Mind the GAP
A highly efficient and successful government program helps small manufacturers improve their bottom lines and create high-paying jobs.
BY TOM MASON
In an era when Minnesota’s state government must be extra careful about how it spends our money (and when shouldn’t it be?), one program—the Growth Acceleration Program (GAP)—operates exactly in a way that helps manufacturers create quality jobs and improve local economies, without getting in their way.
A bipartisan creation of the 2007 Legislature, GAP is a grant that helps smaller manufacturers access specialized consultative assistance training, a service typically accessible only to larger companies with deeper pockets. Its terms enable any manufacturing company with 100 or fewer employees to receive a matching annual grant of up to $25,000.
Its popularity was never questioned. Working through Enterprise Minnesota, the $750,000 in grants was used in just nine months, covering 45 companies and creating some $1.6 million in value. On top of that, its stewardship of public money is equally impressive. Consider these aspects:
Skin in the game. Comedian Mitch Hedberg used to say, “When someone hands you a flier, it’s like they’re saying, ‘Here, you throw this away.’” Too many people and companies treat government giveaway programs the same way. They collect government programs and aid in the same way that kids at the State Fair used wander the grandstand filling their WCCO bags with brochures and coupons and trinkets. They didn’t need waterproofing in their basement, but the brochure was free, so they took it. Likewise, constituents frequently value free aid in proportion to the amount they paid for it. GAP’s requirement for a minimum 50 percent match by companies obliges companies to incorporate resources wisely.

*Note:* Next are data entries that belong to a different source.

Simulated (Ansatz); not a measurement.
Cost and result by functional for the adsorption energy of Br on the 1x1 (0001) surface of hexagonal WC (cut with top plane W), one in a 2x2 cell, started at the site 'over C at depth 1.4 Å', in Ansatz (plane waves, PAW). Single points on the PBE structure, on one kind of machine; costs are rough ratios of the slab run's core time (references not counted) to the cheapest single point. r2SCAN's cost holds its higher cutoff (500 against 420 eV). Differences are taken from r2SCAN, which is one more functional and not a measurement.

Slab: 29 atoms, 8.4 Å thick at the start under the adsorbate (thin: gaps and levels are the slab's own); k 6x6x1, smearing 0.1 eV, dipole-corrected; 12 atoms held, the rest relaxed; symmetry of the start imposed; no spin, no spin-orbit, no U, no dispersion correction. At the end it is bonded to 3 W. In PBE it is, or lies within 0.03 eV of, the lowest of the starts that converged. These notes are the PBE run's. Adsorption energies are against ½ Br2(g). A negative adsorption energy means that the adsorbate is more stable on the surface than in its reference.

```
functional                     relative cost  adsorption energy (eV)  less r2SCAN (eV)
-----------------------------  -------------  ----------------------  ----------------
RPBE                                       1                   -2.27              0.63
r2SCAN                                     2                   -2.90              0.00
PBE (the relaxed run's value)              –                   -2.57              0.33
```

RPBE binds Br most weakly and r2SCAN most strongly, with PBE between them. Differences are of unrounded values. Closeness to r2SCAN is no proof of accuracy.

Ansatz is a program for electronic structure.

No bureaucracy. Every dime expended for the program goes directly to the companies that are looking for help. No government agency nixes the program for “administration fees”—there is no small army of bureaucrats paid to manage (read: bog down) the program with rules, regulations and paperwork. Instead, it works through Enterprise Minnesota’s existing infrastructure, which combines a massive national network of 59 other regional consulting groups, while also receiving zero state funding.
The multiplier effect. State economists estimate that every new manufacturing job spins off two supporting jobs. And the whole state benefits: manufacturing is clearly the backbone of our global exports. Of the $24.2 billion in exported goods from Minnesota in 2006, manufactured goods accounted for 63 percent, or $15.2 billion. And the jobs pay more: the average annual wage per manufacturing employee in Minnesota is $48,915, almost 20 percent higher than the average Minnesota private sector employee.